I would guess that at the second stage day 3 was processed before day 2. But the third stage, which is ordered, can't start "reducing" day 3 before day 2. I think you could easily check this guess extending the information collected at debug points with some data-specific info (e.g. the number of the day being processed).
As far as I understand, hyperthreads aren't quite "even"; one of the threads only has chances to execute when some processor units aren't used by the other one. So I do not wonder if in your case the main thread started to process day 1, the TBB worker thread took day 2 but made slow progress (due to HT), then the main thread completed day 1, took day 3, and having kind of priority on the processor resources completed day 3 before the worker thread finished day 2.
If that's the case, I wonder if adding a pause/yield point right before taking a new token from the pipeline would help the second thread take priority on processor resources and complete its job earlier.

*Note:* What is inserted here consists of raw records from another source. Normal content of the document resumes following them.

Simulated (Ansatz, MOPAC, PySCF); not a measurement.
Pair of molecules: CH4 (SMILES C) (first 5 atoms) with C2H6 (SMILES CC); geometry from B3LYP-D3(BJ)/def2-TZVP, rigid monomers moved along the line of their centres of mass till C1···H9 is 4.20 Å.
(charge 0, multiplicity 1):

I believe that adding yield or pauseoperations to the main thread won't help. OS does not discern logical CPUs in HT systems (at least it was so some time ago). Therefore when the main thread relinquishes its time quantum, the system will see that another thread is already working, and so it will resume the main thread. During all this time the processing will be happening in the same (main) pipeline of the CPU and so the second thread will remain in the secondary (low priority) CPU pipeline.
I think the problem could be solved by increasing the maximal number of tokens in flight. E.g. if the hyper-thread works at 15% of the main one speed, than 7 or 8 tokens will assure the acceptable balance. You couldplay with number of tokens in the range 6-15 and find the value resulting in the maximal throughput.